DILUTION: THE TTAB DON'T NEED NO STINKIN DILUTION
One of the enduring maxims of US trademark law is : No trade no trademark. The dilution doctrine contradicts this maxim by allowing the owner of a trademark to protect that mark across the entire spectrum of commerce. This gives a brand owner property rights in a verbal or nonverbal symbol-without regard to the touchstone of US trademark law - consumer confusion.
The dilution doctine has sharply divided brand owners ever since it was first proposed. Some believe it is essential to protect famous trademarks. Others are firmly convinced that the doctrine is both unnecessary and dangerous. The Trademark Trial and Appeal Board (TTAB) may have inadvertenly demonstrated that the doctrine is indeed unnecessary and (dare I say) dangerous.
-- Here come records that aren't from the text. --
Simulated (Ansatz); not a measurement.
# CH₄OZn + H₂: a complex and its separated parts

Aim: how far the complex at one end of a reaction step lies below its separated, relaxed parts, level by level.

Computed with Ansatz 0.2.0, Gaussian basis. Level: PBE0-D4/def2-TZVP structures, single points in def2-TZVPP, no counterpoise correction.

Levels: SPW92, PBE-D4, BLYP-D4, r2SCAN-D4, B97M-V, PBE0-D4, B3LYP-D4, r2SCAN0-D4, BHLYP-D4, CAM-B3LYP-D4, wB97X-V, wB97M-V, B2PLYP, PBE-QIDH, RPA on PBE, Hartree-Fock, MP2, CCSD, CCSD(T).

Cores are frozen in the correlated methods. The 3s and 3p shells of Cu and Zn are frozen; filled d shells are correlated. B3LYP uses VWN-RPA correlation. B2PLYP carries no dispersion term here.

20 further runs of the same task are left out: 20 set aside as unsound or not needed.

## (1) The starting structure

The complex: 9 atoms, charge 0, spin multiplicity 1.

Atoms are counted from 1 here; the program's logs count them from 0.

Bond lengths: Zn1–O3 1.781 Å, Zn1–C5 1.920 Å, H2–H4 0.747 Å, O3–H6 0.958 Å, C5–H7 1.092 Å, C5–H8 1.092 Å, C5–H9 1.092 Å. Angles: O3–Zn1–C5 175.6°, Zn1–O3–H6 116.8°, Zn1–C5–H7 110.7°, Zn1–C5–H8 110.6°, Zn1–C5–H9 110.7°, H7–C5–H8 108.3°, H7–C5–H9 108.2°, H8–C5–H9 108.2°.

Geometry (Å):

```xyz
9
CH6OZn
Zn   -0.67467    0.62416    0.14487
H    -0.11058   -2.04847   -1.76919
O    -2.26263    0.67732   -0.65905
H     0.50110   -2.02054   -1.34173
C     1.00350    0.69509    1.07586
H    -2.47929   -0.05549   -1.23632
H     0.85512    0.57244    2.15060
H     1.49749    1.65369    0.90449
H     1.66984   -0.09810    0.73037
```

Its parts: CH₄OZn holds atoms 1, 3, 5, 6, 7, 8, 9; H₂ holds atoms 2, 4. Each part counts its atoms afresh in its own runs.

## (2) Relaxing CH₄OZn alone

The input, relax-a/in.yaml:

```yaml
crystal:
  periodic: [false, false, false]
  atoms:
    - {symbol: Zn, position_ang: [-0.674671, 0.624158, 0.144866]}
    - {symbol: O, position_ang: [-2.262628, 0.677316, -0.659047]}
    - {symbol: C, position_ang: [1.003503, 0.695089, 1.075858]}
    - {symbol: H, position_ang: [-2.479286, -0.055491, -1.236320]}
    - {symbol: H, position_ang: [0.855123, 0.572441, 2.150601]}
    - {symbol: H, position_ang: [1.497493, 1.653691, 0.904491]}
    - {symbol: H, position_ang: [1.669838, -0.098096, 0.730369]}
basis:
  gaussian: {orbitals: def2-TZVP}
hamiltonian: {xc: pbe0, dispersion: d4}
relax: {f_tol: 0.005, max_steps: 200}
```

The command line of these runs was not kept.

In Virgin Enterprises Limited v Albion Motor Ford Mercury( TTAB, August 10,2007) the TTAB refused to allow an Albion, Michigan car dealer to federally register the terms VIRGIN VEHICLE, VIRGIN PURCHASE and VIRGIN SALE. Each of these terms was being used in connection with the sale of automobiles. Virgin Enterprises, the creation of Ricard Branson, opposed the attempts to register these terms. Does Virgin have many federally registered trademarks? Yes. Do any of these federal registrations identify automobiles? No.
Virgin based its objection on likelihood of consumer confusion and trademark dilution. The TTAB, after tripping all over itself to recognize the fame of the term VIRGIN , cast aside any formal reliance on the dilution doctrine while granting dilution-like protection to Virgin using the factorial analysis associated with likelihood of confusion.
This method of analysis will undoubtedly please those who believe that certain brands should be protected at all costs.
Brand not famous enough for dilution? Not to worry- your brand can be famous under likelihood of confusion analysis. Part of that fame achieved AFTER the second comer began using the same term? Not to worry. We will happily consider that fame in our analysis- though we would not be able to under the dilution doctrine.
As an advocate, one can only dream about the TTAB leaning towards one's point of view, as they did here. Brief filed a day late? Relax, we'll consider it. Lame and confusing assertion of the family of marks doctine? That's ok- the TTAB will still rely on the doctrine to support its rationale.
For years, those opposed to the dilution doctrine have argued that the doctrine is a solution looking for a problem. While hoping to limit its application they have argued that that the factors used to resolve traditional trademark disputes are flexible enough for most, if not all, the factual circumstances where dilution might otherwise be asserted.
Now that courts have restricted the scope of the dilution doctrine an administrative body like the TTAB genuflects to the flexibility of factorial analysis to silently grant dilution-like protection to brand owners who might not otherwise qualify for such protection.
But there's more....
Whenever I read cases like this I ask : What's really going on here? Or What in the world motivated them to continue this madness? Here, a small Michigan car dealer spent a boatload of money for ???? They did not need to register the VIRGIN terms. The terms were, at best, part of a secondary marketing campaign. And the dealer had been warned by The Ford Motor Company not to use the term VIRGIN in connection with its cars.